U.S. rulers’ worries over the Pentagon’s ability to field a reliable military harkens back to the mass GI rebellion during the Vietnam War. Writing in the June 1971 Armed Forces Journal, Col. Robert Heinl, a Marine historian, described it as “The Collapse of the Armed Forces.” And it was a massive collapse:
• Heinl reported that sedition “infests the Armed Services….There appear to be some 144 underground newspapers…at U.S. military bases in this country and overseas.”
• “Fragging” — the hurling of fragmentation grenades at officers — was common. GI’s raised bounties of up to $1,000 for leaders they wanted to rub out. Requests were published in the GIs’ underground papers. GI Says publicly offered a $10,000 bounty on the lieutenant colonel who led the costly assault on Hamburger Hill in 1969. In 1970 alone, the Pentagon reported 209 fraggings.
• In October, when the USS Kitty Hawk was ordered to return to the Philippines’ Subic Bay, black sailors led a major rebellion, including hand-to-hand battle with Marines sent to break up a meeting on board. The ship was forced to retire to San Francisco for a “6-month re-fitting job” and was removed from the war altogether.

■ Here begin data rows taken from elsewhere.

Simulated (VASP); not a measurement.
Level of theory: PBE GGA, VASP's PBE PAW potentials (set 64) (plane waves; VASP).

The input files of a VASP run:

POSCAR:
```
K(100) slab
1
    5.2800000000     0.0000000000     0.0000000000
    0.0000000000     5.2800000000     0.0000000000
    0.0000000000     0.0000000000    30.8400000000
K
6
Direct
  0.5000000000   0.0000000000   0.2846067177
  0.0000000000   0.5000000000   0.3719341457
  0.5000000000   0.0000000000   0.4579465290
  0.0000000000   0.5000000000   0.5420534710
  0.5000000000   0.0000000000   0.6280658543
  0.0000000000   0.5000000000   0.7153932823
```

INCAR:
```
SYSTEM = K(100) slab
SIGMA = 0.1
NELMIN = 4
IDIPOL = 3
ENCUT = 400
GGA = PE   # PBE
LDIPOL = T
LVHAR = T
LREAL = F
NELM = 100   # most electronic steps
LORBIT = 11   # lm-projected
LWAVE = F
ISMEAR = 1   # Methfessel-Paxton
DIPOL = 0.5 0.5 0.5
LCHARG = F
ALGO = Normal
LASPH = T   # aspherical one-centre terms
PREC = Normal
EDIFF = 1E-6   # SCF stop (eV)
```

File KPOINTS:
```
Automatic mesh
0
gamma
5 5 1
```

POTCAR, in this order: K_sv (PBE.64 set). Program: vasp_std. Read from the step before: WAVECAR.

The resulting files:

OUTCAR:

• By November 1972, five giant aircraft carriers were tied up in San Diego, forced out of combat in the Gulf of Tonkin by crews involved in anti-war activities. When the USS Ranger was ordered into action in June 1972, 20 acts of sabotage culminated in the destruction of the main reduction gear, delaying its sailing for more than four months. When the ship made it back to the Gulf of Tonkin, sailors disabled it once again by deliberately setting it on fire, the sixth major disaster in the Seventh Fleet in a five-week period.
• Sailors on the USS Coral Sea organized a “Stop Our Ship” (SOS) movement, forcing its return to San Francisco. SOS then spread to the USS Enterprise through its underground paper.
• By the end of 1971, resistance was intensifying to the point that U.S. commanders ran short of reliable ground troops to send into battle. When President Richard Nixon resorted to massive air power, launching a 12-day, all-out bombardment of much of North Vietnam, individual pilots refused to participate. The super-secret 6990th Air Force Security Service unit staged a work stoppage bordering on open mutiny. During the stoppage, according to Seymour Hersh’s The Price of Power, there were cheers whenever a B-52 was shot down by the Vietnamese.
• In March 1972, when the USS Midway was ordered to leave San Francisco for Vietnam, protests and sabotage swept the ship. Crewmen spilled 3,000 gallons of oil into San Francisco Bay (San Francisco Chronicle, 5/24/72).
• “Search and evade” — avoidance of combat by units in the field — became a virtual principle of the war.
• Between July 1, 1966 and December 31, 1973, there were 503,926 “incidents of desertion” (NY Times, 8/20/74). In 1970 alone, the Army recorded 65,643 deserters, the rough equivalent of four infantry divisions.
These incidents are only a sampling of the massive resistance and rebellion by GIs during the Vietnam War. Books have since described what was largely kept from the U.S. population. As Colonel Heinl reported in his “Collapse” article, these “widespread conditions among American forces in Vietnam…have only been exceeded in this century…by the collapse of the Tsarist armies in 1916 and 1917” in the Russian Revolution.
What GIs did in the past can be done again.